Hurricane Isaac weakened to a tropical storm as it made its way into Louisiana, with flood defenses built to protect New Orleans proving in good shape so far. The storm's slow progress means rainfall will be intensive.
The weather system weakened slightly as it made its way slowly inland over southeastern Louisiana, weather experts said.
At around 10 a.m. local time, the center of Isaac was located 8 kilometers (5 miles) east of the town of Houma, according to the US National Hurricane Center. That placed it about 80 kilometers miles south-southwest of New Orleans, Louisiana.
The storm had originally targeted the Florida panhandle region before turning toward New Orleans - and awaking fears of a repeat of 2005.
There had been much concern ahead of Isaac's arrival that flood defenses built to protect the city in the wake of that year's devastating Hurricane Katrina disaster might not stand the strain.
Although the storm drove water over the top of one such protective levee, the barrier was not breached.
Lowland floods forecast
Heading slowly northwest, Isaac was said to be producing winds at a topmost speed of 130 kilometers per hour. Although the eye of Isaac was moving away from the city, the NHC said, hurricane force winds could be felt there.
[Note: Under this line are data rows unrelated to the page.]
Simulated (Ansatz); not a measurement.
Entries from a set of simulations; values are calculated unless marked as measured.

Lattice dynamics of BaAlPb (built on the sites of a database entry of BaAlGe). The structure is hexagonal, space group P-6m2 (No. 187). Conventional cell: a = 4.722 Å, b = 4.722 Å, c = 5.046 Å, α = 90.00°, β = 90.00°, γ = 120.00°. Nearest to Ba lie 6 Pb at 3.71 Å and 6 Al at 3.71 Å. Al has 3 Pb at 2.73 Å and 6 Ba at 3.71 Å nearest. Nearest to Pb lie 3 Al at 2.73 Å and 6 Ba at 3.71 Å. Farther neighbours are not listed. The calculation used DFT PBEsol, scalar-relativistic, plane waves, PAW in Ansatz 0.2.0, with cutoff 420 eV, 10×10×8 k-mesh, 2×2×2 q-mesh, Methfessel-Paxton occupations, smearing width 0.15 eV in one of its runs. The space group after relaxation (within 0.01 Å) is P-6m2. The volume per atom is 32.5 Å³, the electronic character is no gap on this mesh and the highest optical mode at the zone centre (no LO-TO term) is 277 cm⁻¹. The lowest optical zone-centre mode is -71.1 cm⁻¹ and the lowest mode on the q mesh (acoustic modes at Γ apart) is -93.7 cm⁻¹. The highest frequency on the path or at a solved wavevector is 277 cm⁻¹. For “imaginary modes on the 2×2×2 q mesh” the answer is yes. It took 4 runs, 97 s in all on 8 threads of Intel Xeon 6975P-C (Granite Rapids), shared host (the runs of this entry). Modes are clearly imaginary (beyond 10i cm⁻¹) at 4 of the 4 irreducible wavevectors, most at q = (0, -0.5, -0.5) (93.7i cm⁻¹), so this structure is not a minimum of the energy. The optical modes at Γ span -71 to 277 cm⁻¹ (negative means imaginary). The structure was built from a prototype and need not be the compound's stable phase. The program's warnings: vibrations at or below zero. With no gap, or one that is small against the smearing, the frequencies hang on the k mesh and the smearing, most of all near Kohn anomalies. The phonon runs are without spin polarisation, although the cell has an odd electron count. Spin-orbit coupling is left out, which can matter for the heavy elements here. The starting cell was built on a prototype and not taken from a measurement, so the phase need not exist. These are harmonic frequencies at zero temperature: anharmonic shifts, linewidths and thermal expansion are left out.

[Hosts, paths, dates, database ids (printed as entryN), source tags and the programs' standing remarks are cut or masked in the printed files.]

Between Wednesday and Friday, the storm was expected to cause 35 centimeters (14 inches) - or more - of rain in an area including Louisiana, southern Mississippi and southwest Alabama. "These rains could result in significant lowland flooding," the NHC said in a statement.
DW's correspondent in Destin, on the Florida coast, reported that damage there had been less severe than originally feared.
At Category 3, Katrina was a much stronger storm than Isaac, rated initially at Category 1. New Orleans has since invested over $10 billion (8 billion euros) in flood-defense systems.